8000+ SEO Location Pages in AEM Without JCR Nodes: 3 Solutions Compared
8000+ SEO Location Pages in AEM Without JCR Nodes: 3 Solutions Compared
The Context
A client requested dedicated pages for every Italian region, province, and municipality to map local resources and improve SEO rankings.
The Numbers
- 20 regions
- ~110 provinces
- ~8000 municipalities
- Total: ~8130 pages
Requirements
✅ Real server-side HTML (not SPA/React) to be indexed by search engines
✅ Clean SEO-friendly URLs: /locations/lombardia/milano/navigli.html
✅ Dynamic content based on location (region/province/municipality name)

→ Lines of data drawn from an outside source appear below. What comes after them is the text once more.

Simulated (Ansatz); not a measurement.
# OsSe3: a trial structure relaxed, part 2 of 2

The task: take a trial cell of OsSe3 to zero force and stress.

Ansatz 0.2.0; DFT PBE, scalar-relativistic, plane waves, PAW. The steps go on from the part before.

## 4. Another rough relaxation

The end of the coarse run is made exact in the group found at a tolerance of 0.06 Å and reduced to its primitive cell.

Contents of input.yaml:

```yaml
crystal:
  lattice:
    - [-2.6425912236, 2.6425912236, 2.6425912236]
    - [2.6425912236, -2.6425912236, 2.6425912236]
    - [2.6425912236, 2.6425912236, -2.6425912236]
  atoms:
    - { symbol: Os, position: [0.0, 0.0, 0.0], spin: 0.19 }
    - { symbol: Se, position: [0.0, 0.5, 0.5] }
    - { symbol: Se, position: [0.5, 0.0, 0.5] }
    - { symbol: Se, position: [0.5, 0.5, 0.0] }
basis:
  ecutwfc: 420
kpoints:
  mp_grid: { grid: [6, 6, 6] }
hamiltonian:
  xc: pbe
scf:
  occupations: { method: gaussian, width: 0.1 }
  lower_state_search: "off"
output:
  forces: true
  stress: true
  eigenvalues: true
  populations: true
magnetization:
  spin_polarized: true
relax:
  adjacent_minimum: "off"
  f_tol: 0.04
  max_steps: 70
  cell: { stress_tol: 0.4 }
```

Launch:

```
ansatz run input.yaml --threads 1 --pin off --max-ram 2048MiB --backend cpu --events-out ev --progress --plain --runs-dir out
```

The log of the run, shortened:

❌ Zero JCR nodes (or bare minimum) to avoid bloating authoring
The Problem
Creating 8130 physical pages in /content would be a disaster:
- ❌ Degraded siteadmin performance
- ❌ Very slow backup/restore
- ❌ Complex deployments
- ❌ Impossible to maintain at scale
- ❌ Risk of timeouts when rendering the tree
Question: How to generate thousands of SEO-friendly HTML pages without creating thousands of JCR nodes?
Solution 1: ISTAT JSON + In-Memory Service (Implemented)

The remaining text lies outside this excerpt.